Portugal understands this better than most. From Lisbon’s role as a European production hub to the international appetite for Portuguese-speaking culture, screen visibility has become part of how countries compete for tourism, investment and influence. For the wider Lusophone world, this matters even more. Angola is not a distant story for Portugal. It is a country tied to Portugal through language, history, migration, business, culture and family networks that continue to shape both societies.

That is why Will Smith’s visit to Angola in March 2026 deserves to be examined with far more seriousness than is usually given to celebrity news. Smith visited Luanda as part of a delegation from the E1 League, the world championship for electric powerboat racing, and was received by President João Lourenço at the Presidential Palace. There, they discussed opportunities for cooperation in the audiovisual sector and the promotion of national tourism.

The image carries a symbolic force that anyone can immediately understand: one of the most famous actors on the planet, seated opposite the President of Angola, in a meeting treated with the seriousness of a state-level engagement.

Smith went further. He told journalists that he hoped to film action scenes in Angola for a future instalment of the Bad Boys franchise and even suggested, with the informality of a natural showman, that President João Lourenço take part in a car-racing scene.

Whether or not such a scene ever reaches the screen is almost beside the point. What matters is what the proposal communicates: Angola is a country where a Hollywood star feels safe enough, excited enough and inspired enough to imagine a blockbuster.

For Portugal, this should be more than a curiosity. It points to a wider opportunity for the Portuguese-speaking world to position itself within the global screen economy. Angola has landscapes, music, urban energy, coastal settings and cultural depth that remain underexplored by international cinema. Portugal has production experience, European market access, technical talent, and a growing reputation as a filming destination. Between Lisbon and Luanda, there is the possibility of a more ambitious Lusophone audiovisual corridor.

This is not only about cinema. It is about tourism, trade, soft power and national reputation. New Zealand learned this through The Lord of the Rings. Croatia learned it through Game of Thrones. Colombia learned it through Narcos, for better and for worse. Africa has also begun to write this lesson on its own terms: Nollywood is one of the world’s largest film industries by volume, while countries such as Kenya and Rwanda have worked actively to attract international production.
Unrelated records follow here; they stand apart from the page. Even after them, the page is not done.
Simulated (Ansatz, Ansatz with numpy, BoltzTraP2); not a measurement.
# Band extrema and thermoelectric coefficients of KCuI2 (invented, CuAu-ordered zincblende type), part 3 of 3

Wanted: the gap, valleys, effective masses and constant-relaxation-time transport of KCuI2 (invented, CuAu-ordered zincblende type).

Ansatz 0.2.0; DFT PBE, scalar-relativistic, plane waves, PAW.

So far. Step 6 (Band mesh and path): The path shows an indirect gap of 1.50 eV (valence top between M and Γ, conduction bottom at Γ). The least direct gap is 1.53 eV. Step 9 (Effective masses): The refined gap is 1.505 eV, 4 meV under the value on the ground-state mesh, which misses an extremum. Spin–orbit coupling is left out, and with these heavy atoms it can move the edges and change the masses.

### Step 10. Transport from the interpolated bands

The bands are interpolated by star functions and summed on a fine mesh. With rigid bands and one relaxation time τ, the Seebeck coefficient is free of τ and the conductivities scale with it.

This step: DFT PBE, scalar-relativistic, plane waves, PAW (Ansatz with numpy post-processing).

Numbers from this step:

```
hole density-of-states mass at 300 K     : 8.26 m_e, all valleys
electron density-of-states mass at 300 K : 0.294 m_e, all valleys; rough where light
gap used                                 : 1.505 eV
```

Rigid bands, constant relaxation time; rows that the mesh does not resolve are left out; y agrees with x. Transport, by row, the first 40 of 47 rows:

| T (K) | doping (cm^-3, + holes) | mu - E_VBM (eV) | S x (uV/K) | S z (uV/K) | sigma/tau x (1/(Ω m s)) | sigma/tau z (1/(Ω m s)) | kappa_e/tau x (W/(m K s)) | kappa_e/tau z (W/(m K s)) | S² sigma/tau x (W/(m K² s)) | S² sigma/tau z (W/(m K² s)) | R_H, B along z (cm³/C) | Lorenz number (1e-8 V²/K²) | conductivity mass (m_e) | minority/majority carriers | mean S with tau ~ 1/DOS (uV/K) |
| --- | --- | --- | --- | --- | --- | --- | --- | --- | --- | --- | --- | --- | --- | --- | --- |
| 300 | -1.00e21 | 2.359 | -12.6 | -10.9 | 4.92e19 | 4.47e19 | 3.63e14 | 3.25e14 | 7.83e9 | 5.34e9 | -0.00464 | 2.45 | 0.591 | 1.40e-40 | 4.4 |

Angola now has a chance to enter that conversation with a distinctly Lusophone identity. That matters because the global imagination of Angola has too often been shaped by images of war, poverty and instability. These narratives are difficult to reverse through speeches or policy documents alone. They are reversed through images: Will Smith smiling in Luanda, speaking enthusiastically about Angolan culture, and imagining action sequences on the streets of the capital.

The wider context strengthens the point. Luanda is set to host a stage of the E1 World Championship, an event associated with international names such as LeBron James, Tom Brady and Rafael Nadal. Angola is only the second African country to join the circuit, placing Luanda among a growing group of African cities competing for global media attention.

This should be of particular interest to Portugal. The relationship between Portugal and Angola is often discussed through history, diplomacy, energy, banking, migration or business. But culture may become one of the most important bridges of all. A stronger Angolan film and tourism profile would not weaken Portugal’s role; it could strengthen the entire Portuguese-speaking cultural space.

There is a practical argument here too. Portuguese production companies, tourism operators, investors, streaming platforms and creative professionals should be paying attention. Angola’s rise as a possible filming destination could create opportunities for co-productions, technical partnerships, location services, training programmes and cross-market storytelling. A successful international production in Luanda would not only promote Angola. It would also raise the profile of Portuguese-language cinema and audiovisual cooperation more broadly.

This is where the Will Smith visit becomes significant. It is not simply the story of a celebrity in Luanda. It is a sign that Angola is becoming legible to the global entertainment industry in a new way. For a country long viewed through the lens of conflict, that is no small thing.

It will be Angola telling the world, through the most powerful language there is, that this is a country worth being in. And for Portugal, it should also be a reminder that the Portuguese-speaking world is not only a shared past. It can also be a shared cultural and economic future.